This is a new space, uncharted territory.  This space where I hold and respect and honor the memories, where I give them the time and love and space to be, and to be done.  This space of light and joy and this sense of wonder at it all, this process, the Survival, the awareness that each new moment is a gift if I only recognize it... feels like freedom.. like running down a deserted beach, feet splashing through the waves, sun on my face and wind in my hair.   It feels like riding a bike down a hill, when it almost feels like flying.  Feels like peace, like possibility and laughter and love.

I understand and accept that tomorrow may feel different.   That this process is ever-changing, and tomorrow or the next day or the day after that may bring back fear, terror, but I also KNOW that this space, just here, will forever be part of the core of me now.  This certainty that I can do this, that I am on the right path, that I need only take the next step and trust in this process, it will not fail me, I will not fail me.. we have already won, and we win every single moment that we are alive.

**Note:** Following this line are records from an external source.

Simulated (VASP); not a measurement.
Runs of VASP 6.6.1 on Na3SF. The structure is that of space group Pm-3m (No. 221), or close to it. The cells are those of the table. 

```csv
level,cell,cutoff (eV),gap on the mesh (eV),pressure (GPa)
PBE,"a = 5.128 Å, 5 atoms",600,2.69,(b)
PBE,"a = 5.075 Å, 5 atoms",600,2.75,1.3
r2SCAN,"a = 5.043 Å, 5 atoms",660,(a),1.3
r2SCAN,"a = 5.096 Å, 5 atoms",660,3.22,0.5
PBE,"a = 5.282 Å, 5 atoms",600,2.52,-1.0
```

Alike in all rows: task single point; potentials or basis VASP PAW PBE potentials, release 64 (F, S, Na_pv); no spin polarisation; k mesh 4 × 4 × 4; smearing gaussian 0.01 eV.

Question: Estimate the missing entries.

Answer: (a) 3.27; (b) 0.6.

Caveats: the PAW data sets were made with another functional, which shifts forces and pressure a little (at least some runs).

Thank you for the work you are doing, for the steps you take on your healing path, thank you for being a Survivor and lighting the path ahead for me, take a few minutes today, try to honor and cherish yourself, you Survived, you won, be good to you..... 

Wednesday, January 30, 2013

Cultivating the Garden of Compassion



I've been fighting the urge to shut down, resist, run away from what comes next in my healing process for a very long time.   The door to what comes next looms in front of me and I feel clearly my body and mind and heart as terror washes over me and every muscle, every fiber of my being shouts: NO!    I've been working hard trying to figure out how to stop fighting, stop resisting, to let what comes, come.   And yet, still I found myself running the opposite direction.

All along I've known, the only way out is through, but knowing that and being able to go through are two separate things.   The internal terror from years of brain washing are fierce - flashing red lights, an ear-wrenching alarm sounding and screams of STOP, GO BACK, RUN, DEATH AHEAD are overwhelming.

Memories are knocking at the door, kinesthetic body memories sneaking through the cracks, sliding under it, making my body spasm and cramp and hurt.  And still, I've been resisting.

Perhaps I've been looking at the whole thing in the wrong way.   Could it be it's as simple as being more compassionate, more tender....having a little mercy for myself and whatever comes next?    Maybe I don't have to face it all with a fierce "Come and get me!" attitude, but rather a softening, a gentleness and understanding for it all.

I'm going to cultivate compassion, for myself, for this healing journey, for the memories to come, for the child I was and for the woman I will be.   It's strange that I have limitless compassion for all beings on this planet, except....myself.   I'm going to tend my inner garden, sowing seeds of compassion, tenderness, love....selfishly this time, all for me, who I am, who I was and who I will be.

In the end it seems, it's not about fighting or resisting or even silent acceptance.... it's about becoming as tender hearted toward myself as I am toward others.   It's about softness and opening up, trusting that as my petals open the sun will be there to help me grow, that the world won't end because I see my history or tell my story.   Those fears are old, like old VHS tapes, and it's time to record over them with a different story.  A story of survival, yes, but also a story of learning to thrive, grow, reach, be free and find joy.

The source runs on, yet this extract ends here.